Campus Watch Responds:
[Ed: The following entry was reposted from the Campus Watch blog post, “Priyamvada Gopal of Cambridge University Gets Campus Watch Wrong, Laments Cancellation of UCU Boycott Debate”]
Cambridge University English professor Priyamvada Gopal, writing in today’s Guardian, charges Campus Watch with attempting to deny free speech to academics with whom we disagree. Gopal is upset that the University and College Union, a British academic organization, has backed off its proposed debate on whether or not to boycott Israeli universities.
She titles her op-ed “A Shameful Silence.” Along the way, she mischaracterizes Campus Watch and its mission.
Gopal writes:
The move [to cancel public debates on implementing the boycott] comes at a time when academic freedom cannot be taken for granted….Organisations such as Campus Watch monitor what academics write and teach, compile blacklists and attempt to shut down debate, despite their claim to support free speech. Respected scholars who have faced campaigns include Columbia University’s Middle East specialist Joseph Massad, who was accused and then cleared of anti-semitism; outspoken Michigan professor Juan Cole; and Norman Finkelstein, refused tenure and forced to resign after DePaul University came under external pressure. Most recently, Archbishop Desmond Tutu was banned by the University of St Thomas in Minnesota because of his stance on Israel/Palestine.
To state the obvious: CW does not compile blacklists; where does she see them on our site?
As for the tired charge that CW aims to “shut down debate,” it is rather the case that Gopal and her allies are so unused to debate of any kind that the mere appearance of alternative views causes them to swoon and cry foul. I invite critics to tell us precisely what mechanisms we use for achieving this grand claim. They cannot, of course, for we neither wish it nor have it within our means to achieve it.
Gopal objects to CW’s research on Joseph Massad, who was, as those who can discern gold from brass know, “cleared” only to the degree that an internal committee at Columbia denied that he is an anti-Semite. Massad’s statement to the committee was called by Martin Kramer, “a bizarre collage of self-serving lies, half-truths, and conspiracy theories.” Massad continues to call Israel a “racist state,” and the committee’s conclusions hardly settled the matter to the satisfaction of many outside observers and members of the Columbia community.

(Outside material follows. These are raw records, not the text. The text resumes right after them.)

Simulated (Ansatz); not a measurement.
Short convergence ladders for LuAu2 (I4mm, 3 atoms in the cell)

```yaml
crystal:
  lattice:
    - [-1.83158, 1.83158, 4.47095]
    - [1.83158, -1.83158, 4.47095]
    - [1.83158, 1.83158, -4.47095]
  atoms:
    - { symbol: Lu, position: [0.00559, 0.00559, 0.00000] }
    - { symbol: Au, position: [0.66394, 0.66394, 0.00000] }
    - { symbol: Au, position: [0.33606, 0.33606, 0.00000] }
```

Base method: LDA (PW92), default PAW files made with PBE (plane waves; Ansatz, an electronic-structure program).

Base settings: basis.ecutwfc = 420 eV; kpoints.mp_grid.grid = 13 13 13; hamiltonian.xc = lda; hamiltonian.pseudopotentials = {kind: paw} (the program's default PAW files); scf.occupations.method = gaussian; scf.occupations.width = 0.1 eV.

And what of Cole? He is a full professor of history at a major research institution (Michigan), active on the speaking tour (he’s at Penn today), and free to speak his mind, as he should be. It’s just that, to the regret of Gopal and her ilk who seek to hermetically seal academe from the outside world, Cole’s words are challenged regularly.
Gopal’s inclusion of Finkelstein and Archbishop Tutu in her list of supposedly silenced heroes further exposes her lack of research: we have never commissioned a single item on either man, as Campus Watch does not take positions on questions of tenure or on campus speakers.
If Gopal cannot bring herself to accept the legitimacy of external criticism of Middle East studies, she might at least spend a few minutes engaged in basic research before she attempts her next op-ed.